(ORDO NEWS) — Analysis of ancient manure showed that people began to care for animals even before they became farmers. This is contrary to pre-existing scientific ideas about the transition to agriculture.
The journal PLOS One published the work of a group of researchers led by Alexia Smith (Alexia Smith) from the University of Connecticut (USA).
Scientists analyzed animal excrement collected in Abu Hureyra (Syria) and came to unexpected conclusions.
Abu Hureyra is a Mesolithic (Epipaleolithic) and early Neolithic archaeological site in northern Mesopotamia. It is located on a mountain plateau near the south bank of the Euphrates.
The age of the earliest finds made there is more than 13 thousand years. Most likely, carriers of the Natufian culture originally lived there.
The settlement at Abu Hureyra was finally abandoned only after 5000 BC. That is, people lived in this place for thousands of years – and just at the time when they switched from hunting and gathering to agriculture and cattle breeding.
Usually, scientists judge whether cattle were domesticated in a particular area or not, by the bones. In domesticated animals, they are more gracile, lighter than in their wild relatives. But Alexia Smith and her colleagues went the other way.

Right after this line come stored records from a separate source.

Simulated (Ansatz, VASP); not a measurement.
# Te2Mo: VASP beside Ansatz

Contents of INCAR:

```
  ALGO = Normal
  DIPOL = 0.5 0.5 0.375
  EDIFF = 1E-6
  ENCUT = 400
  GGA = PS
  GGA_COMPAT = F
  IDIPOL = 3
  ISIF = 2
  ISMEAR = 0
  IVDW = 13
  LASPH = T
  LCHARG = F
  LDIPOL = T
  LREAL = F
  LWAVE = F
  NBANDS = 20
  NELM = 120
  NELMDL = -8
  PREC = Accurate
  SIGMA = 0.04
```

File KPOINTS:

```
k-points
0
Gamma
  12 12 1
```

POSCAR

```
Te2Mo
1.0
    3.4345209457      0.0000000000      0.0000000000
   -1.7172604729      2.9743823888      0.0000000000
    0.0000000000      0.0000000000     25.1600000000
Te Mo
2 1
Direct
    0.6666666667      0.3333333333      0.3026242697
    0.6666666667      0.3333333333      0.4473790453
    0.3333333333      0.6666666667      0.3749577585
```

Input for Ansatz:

They analyzed soil samples collected at Abu Hureyra during excavations in the 1970s. In them, scientists found an accumulation of spherulites – microscopic balls based on calcium carbonate, which are formed in the intestines of many herbivores and enter their feces.
They can be found in the accumulations of manure present where animals were once kept.
The specimens were found near an ancient adobe hut, allowing researchers to date the dung deposits.
Their analysis shows that people who lived in Abu Hureyra about 12,800-12,300 years ago (during the Epipaleolithic era) kept animals, possibly sheep, right next to their dwellings, and sheep dung served them as fuel.
Later, as evidenced by other archaeological sites, the Neolithic inhabitants of the site continued to use dung as a fuel, as well as a component for covering the floor.
The subsequent drop in the number of spherulites at this location may indicate that animals are grazing away from human dwellings. Such a scheme is typical of the large-scale cattle breeding familiar to us.
This is a rather unexpected result. It is widely believed in the scientific community that people first took up agriculture and only then cattle breeding.
But the conclusions of the authors of the work suggest the opposite, at least for this region: people began to bring live animals to their homes and keep them there for some time, take care of them – and before they switched to cultivating the fields.
The fact that the people of Abu Hureyra had not yet switched to agriculture at that time is evidenced by the results of the excavations: there are no traces of cultivated plants, no tools associated with their cultivation.
The paper says: “Until recently, it was difficult to find a method that would allow archaeologists to study the earliest experiments in animal care before the full domestication of animals and pastoralism.
So it’s very interesting to see that dung residues can help us trace the different ways humans interact with animals at an early stage. We were surprised when we realized that hunter-gatherers brought live animals to Abu Hureyra between 12,800 and 12,300 years ago and kept them outside their hut.
This is almost 2,000 years earlier than what we see elsewhere, although it is in line with what we might expect for the Euphrates valley.”
The researchers plan to continue analyzing the materials from Abu Hureyra and add that a similar method is applicable to the study of other Mesolithic sites, especially in Southeast Asia. This could give a very interesting result.